At the January 22, 2026 BPAC Infrastructure Committee meeting, Oakland DOT staff provided an introductory presentation on a planned corridor project along 18th Street in West Oakland. This project is funded by a state Affordable Housing and Sustainable Communities (AHSC) grant and includes repaving, railroad track removal, a road diet, pedestrian safety islands, buffered bike lanes, and other potential elements.
An excerpt is below, followed by the full presentation and notes.
Background and Timeline
- Affordable Housing Sustainable Communities (AHSC) – California grant program that funds combined housing and transportation projects that reduce greenhouse gas emissions.

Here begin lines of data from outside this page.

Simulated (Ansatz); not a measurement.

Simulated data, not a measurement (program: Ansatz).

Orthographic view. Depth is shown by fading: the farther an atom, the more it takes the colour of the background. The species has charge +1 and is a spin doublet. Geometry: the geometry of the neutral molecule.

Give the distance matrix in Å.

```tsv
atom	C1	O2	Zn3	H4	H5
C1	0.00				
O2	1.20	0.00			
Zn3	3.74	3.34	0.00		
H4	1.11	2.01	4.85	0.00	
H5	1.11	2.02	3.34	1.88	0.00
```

- This application was awarded for the Mandela Station affordable housing project and this 18th St transportation project.
- 2020: Approved as part of an Affordable Housing Sustainable Communities (AHSC) grant award.
- 2020-2025: Affordable Housing Development Team finalized funding package and required agreements.
- 2024-2025: 18th St from Wood St to Mandela Parkway paved and project scope implemented.
- Spring 2026: 17th St/18th St from Market St to Brush St will be installed by a currently in-construction project.
- Summer 2026: This section 18th St from Peralta St to Market St planned to be installed.
Next Steps
- January-February:
- Stakeholder introductions and assess community needs
- Develop initial conceptual design
- February-March:
- Additional stakeholder outreach
- Broader public outreach (mailer, site walks, etc.) as appropriate
- Refine conceptual design
- Spring
- Detailed design
- Summer
- Construction
Presentation







Presentation notes
- This project is a collaboration between Oakland DOT’s complete streets infrastructure division and the bicyclist division. Separate upgrades on the corridor are also happening through through the paving program, starting later in 2026.
- The entire design process will be completed in-house by OakDOT staff.
- 18th St used to connect to the Cypress Freeway prior to its demolition following the Loma Prieta earthquake. It no longer serves this purpose and is overbuilt for current uses.
- The grant funding program that funded this project is primarily for affordable housing in West Oakland. It also includes this 18th Street project as well as new BART cars, transit passes, bike education classes, and other investments.
- This grant funding covers 18th St from Brush to Wood.
- 18th from Wood to Mandela has already been paved and upgraded via paving program and private development (speed humps, stop sign changes, and some buffered bike lanes).
- Market to Mandela a separate project is already underway
- So this project will include Market to Brush, similar treatments to West Street project completed several years ago between 52nd St and San Pablo Ave.
- This project was initiated a long time ago, so staff will be reconnecting with key stakeholders in the community to get feedback and accommodate additional needs.
- Oakland DOT staff will try to come back to the committee at the March meeting with a more detailed design update.
Discussion notes
- Will the painted buffer bike lanes be safe?
- For the connection to KIPP Bridge Academy, is a one-way to two-way conversation being considered for 17th/18th Street?
- The separate project from Market to Brush will include eastbound bike lanes.
- Make sure to connect with the Ballers baseball team for coordination and promotion after construction, since this facility will deliver people directly to the ballpark — they are interested in increasing bike modeshare to games.
- The other project will add bike lanes from Market to MLK eastbound, but not MLK to Brush eastbound — Please consider future opportunities to complete this bikeway gap.
- Will there be posts or daylighting to constrain car turning speeds at intersections that aren’t getting pedestrian islands?
- Project will do standard daylighting for right-turn visibility but no sidewalk extensions.
- Is there any treatment near schools to address school pick-up/drop-off traffic bike lane blockages?
- This is a known issue at many schools around Oakland – Previously a treatment similar to Berkeley HS on Milvia in Berkeley was considered — It turned out to be too expensive to incorporate into this project, but staff will continue looking for opportunities.
- Bike East Bay was included in the AHSC grant funding to provide 3 years of bike education programming for future affordable housing development residents — very happy that the 18th St will be completed before the housing, allowing Bike East Bay to take residents on rides using the new facility — this funding is an agreement between the developer and Bike East Bay, and not with the city.